Whose side are they on? Apple REFUSES court order to unlock dead Islamic terrorist’s iPhone found after husband and wife’s San Bernardino attack
- Apple CEO Tim Cook posted a message on the company’s website Wednesday morning stating their intentions to fight the court order
- A U.S. magistrate judge ordered Apple to help the FBI bypass the passcode on alleged San Bernardino shooter Syed Farook’s work iPhone
- In 2014, Apple updated its iPhone operating system to require that the phone be locked by a passcode that only the user knows
- The phone now has a self-destruct feature which erases the phone’s data after too many unsuccessful attempts to unlock it
- Previously, the company could use a tool that would physically plug into the phone in order to respond to government search warrant requests
- Farook and his wife Tashfeen Malik were killed in a shootout with police after killing 14 at a holiday luncheon for Farook’s office on December 2
Apple has refused a federal order to hack into the iPhone of one of the San Bernardino shooters, claiming it would undermine encryption by creating a backdoor that could potentially be used on other future devices.
CEO Tim Cook’s ferocious response, posted early Wednesday on the company’s website, came after an order from U.S. Magistrate Judge Sheri Pym that Apple Inc. help the Obama administration break into the encrypted phone.
The first-of-its-kind ruling was a significant victory for the Justice Department in a technology policy debate that pits digital privacy against national security interests.
Noting the order Tuesday from federal Magistrate Judge Sheri Pym in California, Cook said ‘this moment calls for public discussion, and we want our customers and people around the country to understand what is at stake.’
Cook argued that the order ‘has implications far beyond the legal case at hand.’
Pym’s order to Apple to help the FBI hack into an encrypted iPhone belonging to one of the San Bernardino, California shooters set the stage for a legal fight between the federal government and Silicon Valley over a first-of-its-kind ruling.
The order, in which Apple is being directed to assist the FBI in breaking into an encrypted iPhone belonging to one of the San Bernardo shooters, represents a significant victory for the Justice Department.
The Obama administration has embraced stronger encryption as a way to keep consumers safe on the Internet, but struggled to find a compelling example to make its case.
Cook said that the U.S. government order would undermine encryption by using specialized software to create an essential back door that he compared to a ‘master key, capable of opening hundreds of millions of locks.’

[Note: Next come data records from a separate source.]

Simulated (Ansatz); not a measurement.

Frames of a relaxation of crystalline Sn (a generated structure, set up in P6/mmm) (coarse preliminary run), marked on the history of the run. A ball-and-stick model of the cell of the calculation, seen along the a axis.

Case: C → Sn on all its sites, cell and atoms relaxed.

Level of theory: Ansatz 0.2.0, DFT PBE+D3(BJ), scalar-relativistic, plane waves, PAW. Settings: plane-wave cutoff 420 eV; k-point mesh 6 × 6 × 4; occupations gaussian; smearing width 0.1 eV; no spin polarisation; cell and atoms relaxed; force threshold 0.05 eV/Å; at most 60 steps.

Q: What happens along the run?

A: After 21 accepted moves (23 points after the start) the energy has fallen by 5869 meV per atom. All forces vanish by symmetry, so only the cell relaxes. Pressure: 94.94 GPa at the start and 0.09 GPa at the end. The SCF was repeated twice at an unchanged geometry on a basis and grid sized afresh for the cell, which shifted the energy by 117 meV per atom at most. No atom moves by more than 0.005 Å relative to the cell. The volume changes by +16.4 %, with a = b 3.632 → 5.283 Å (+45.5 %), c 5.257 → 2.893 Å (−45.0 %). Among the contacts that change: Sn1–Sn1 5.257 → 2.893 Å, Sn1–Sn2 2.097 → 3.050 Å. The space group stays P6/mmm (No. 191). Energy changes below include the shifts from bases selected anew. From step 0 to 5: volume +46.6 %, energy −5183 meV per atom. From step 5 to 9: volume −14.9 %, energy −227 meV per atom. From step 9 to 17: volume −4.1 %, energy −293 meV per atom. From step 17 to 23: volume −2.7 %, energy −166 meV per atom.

‘In the wrong hands, this software – which does not exist today – would have the potential to unlock any iPhone in someone’s physical possession,’ Cook wrote.
‘The FBI may use different words to describe this tool, but make no mistake: Building a version of iOS that bypasses security in this way would undeniably create a back door.
‘And while the government may argue that its use would be limited to this case, there is no way to guarantee such control.’
Josh Earnest, the White House spokesman today deferred to the Justice Department but said it was important to recognize the government is not asking Apple to ‘create a new backdoor to its products.’
He said the case was about federal investigators learning ‘as much as they can about this one case.’
‘The president certainly believes that is an important national priority,’ he said.